Kitchen Superstitions

You probably don’t have any ladders, black cats, or mirrors in your kitchen so you’re one step ahead of the rest in warding off bad luck. However, every occupation comes with some superstitions. Here are some fun beliefs about bad luck in the kitchen.

  • Garlic wards off vampires and the curse of the evil eye.
  • Uneven chopsticks mean you’ll miss your ride somewhere.
  • Bringing bananas on a ship means bad luck in your catch and a possible lost at sea scenario.
  • An onion full of pins on the windowsill keeps away bad spirits.
  • Peanuts give performers bad luck.
  • When you give someone a knife it will break apart your relationship.
  • If you hand someone a hot pepper it can ruin your relationship.
  • You’ll have bad luck if you give parsley as a present.
  • When you give someone an orange they will fall in love with you.
  • If more than one person pours your tea you’ll have bad luck.
  • A large air bubble inside a loaf of breads is a sign someone will die.
  • If you don’t crush your egg shells a witch will use them to cause storms at sea.

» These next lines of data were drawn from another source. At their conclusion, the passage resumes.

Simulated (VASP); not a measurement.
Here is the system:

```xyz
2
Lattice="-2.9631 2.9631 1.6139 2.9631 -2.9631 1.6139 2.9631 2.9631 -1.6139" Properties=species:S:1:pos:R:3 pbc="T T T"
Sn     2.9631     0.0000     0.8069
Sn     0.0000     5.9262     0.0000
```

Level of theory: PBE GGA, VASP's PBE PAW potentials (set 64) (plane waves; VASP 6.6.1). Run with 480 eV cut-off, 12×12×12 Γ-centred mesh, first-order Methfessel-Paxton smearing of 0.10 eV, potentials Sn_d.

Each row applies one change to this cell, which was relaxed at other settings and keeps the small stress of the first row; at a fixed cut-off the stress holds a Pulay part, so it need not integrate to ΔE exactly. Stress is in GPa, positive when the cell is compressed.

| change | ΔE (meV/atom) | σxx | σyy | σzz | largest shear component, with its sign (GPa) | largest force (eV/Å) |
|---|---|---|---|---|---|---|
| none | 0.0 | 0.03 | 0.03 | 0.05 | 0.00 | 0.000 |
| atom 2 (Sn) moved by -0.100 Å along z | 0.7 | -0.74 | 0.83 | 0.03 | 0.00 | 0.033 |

While many superstitious have roots in ancient civilizations and older cultures from around the world, some seemingly sprout from nowhere. A few top chefs shared their silly worries and habits with Food & Wine Magazine:

  • Chef Brian Hill says “I like to have perfectly clean sea salt on my station before every shift. I think if I do that I’ll make it through service much better,…”
  • Joey Campanaro reports “if there’s a light bulb out at your station, it’s bad luck.”
  • Nick Anderer says ““I always add chopped parsley along with garlic and olive oil when I start a pan sauce for pasta, even though it probably doesn’t do a damn thing.”

Whether you take them seriously or just follow them out of habit, superstitions play a role in most kitchens around the world.